As immigration reform rushed to the front of the political agenda last spring, Contributing Editor Carolyn Lochhead had a sense of déjà vu. As a student at Berkeley in the '80s and as a reporter for the San Francisco Chronicle since 1991, she was sure she'd seen this debate before. "The 1986 immigration bill was supposed to fix it," she recalls. As she researched "A Legacy of the Unforeseen" (page 35), Lochhead learned that the reruns were much older than that: The history of immigration "crises" is a cycle of panics followed by solutions that don't actually solve anything—but which always, she notes, "have unintended consequences."

In their research, George Mason University economists Tyler Cowen and Daniel M. Rothschild rigorously analyze global markets and human migration. Rigorous analysis hasn't been plentiful in the immigration debate. "I think it's an important discussion for America to have," Rothschild says, "but it degenerates quickly into appeals to emotion rather than appeals to reason." In "Don't Bad-Mouth Unskilled Immigrants" (page 42), the duo looks at the positive impact such workers have on the economy. That's something Cowen, who blogs at and writes an economics column for The New York Times, can prove another way: He maintains a popular online ethnic dining guide for the D.C. area, based on the idea that "restaurants manifest the spirit of capitalist multiculturalism."
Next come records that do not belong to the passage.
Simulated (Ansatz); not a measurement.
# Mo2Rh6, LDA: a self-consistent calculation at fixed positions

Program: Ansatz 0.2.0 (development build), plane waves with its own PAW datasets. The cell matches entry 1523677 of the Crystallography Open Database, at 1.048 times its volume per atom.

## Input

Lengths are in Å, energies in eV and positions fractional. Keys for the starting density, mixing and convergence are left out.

"There's nothing wrong with organic food," stresses Cheryl Miller, who has some Thai sweet black rice stashed away in her cupboard. What she can't stand is the holier-than-thou attitude of organic boosters like Judith Levine. In "Shopping for Me, But Not for Thee" (page 61), Miller takes on Levine's memoir Not Buying It, a book that confuses Levine's consumer choices with a war on capitalism. Living comfortably in Washington, D.C., Miller says the lifestyle she and Levine enjoy has its merits, but "cornerstone of a political philosophy" is not one of them.